To me it, would make more sense to use the diode reverse both for the datasheet to match the Q and t graphs for a rising input. Also this is actually how most bridges use them. YOu want the turn ON time slower than turn OFF to create the dead-time and avoid cross conduction for some period like 1us depending on load L/RdsOn. Otherwise you up with continuous conduction in the choke and cross-conduction failure in the push-pull FETs.

Note that C rises rapidly between Vgs(th) and up to 2 to 3x this threshold where RdsOn reaches near the rated low value but not quite.

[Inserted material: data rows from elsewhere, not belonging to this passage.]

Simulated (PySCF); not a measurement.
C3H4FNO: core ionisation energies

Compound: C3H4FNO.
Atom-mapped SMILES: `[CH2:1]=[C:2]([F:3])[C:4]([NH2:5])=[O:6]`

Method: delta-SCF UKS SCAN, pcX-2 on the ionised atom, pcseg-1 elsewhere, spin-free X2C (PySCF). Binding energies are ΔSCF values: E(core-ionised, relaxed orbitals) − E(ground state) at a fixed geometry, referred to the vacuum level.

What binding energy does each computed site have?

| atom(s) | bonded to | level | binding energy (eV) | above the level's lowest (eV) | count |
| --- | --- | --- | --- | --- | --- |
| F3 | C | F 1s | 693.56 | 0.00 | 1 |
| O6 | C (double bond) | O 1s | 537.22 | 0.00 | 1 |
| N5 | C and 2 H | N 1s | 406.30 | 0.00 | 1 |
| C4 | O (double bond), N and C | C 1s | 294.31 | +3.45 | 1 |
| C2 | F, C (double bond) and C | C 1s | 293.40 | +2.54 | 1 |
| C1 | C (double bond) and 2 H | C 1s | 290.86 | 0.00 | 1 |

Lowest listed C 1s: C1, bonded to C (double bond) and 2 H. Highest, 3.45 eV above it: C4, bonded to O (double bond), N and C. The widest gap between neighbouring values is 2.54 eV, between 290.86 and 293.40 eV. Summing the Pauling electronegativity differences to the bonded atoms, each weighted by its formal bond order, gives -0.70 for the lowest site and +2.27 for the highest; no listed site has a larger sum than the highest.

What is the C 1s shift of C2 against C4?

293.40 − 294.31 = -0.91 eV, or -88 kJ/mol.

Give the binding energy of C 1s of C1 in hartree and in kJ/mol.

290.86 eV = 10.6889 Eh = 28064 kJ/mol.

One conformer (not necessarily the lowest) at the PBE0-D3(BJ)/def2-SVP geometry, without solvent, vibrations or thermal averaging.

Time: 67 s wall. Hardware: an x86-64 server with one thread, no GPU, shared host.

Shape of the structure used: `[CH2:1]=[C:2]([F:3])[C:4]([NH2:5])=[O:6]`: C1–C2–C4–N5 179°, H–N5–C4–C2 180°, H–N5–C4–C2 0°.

So I suggest you use the diode in Fwd Mode to turn OFF with it's bulk resistance based on power rating of the diode Rs [Ω] ~ 1/2P[Ω], (ballpark +/-50%) and the Rg selected to determine your dead time on the order of 3~5x Rs of the diode. You can add a small R in series with the diode in order to reduce the ballpark tolerances for more consistent production results.

This is not intended to give you a complete answer but more to think about. 1us depending on L can vary widely. It is typically the difference between worst case Tdt=turn {on-off} time.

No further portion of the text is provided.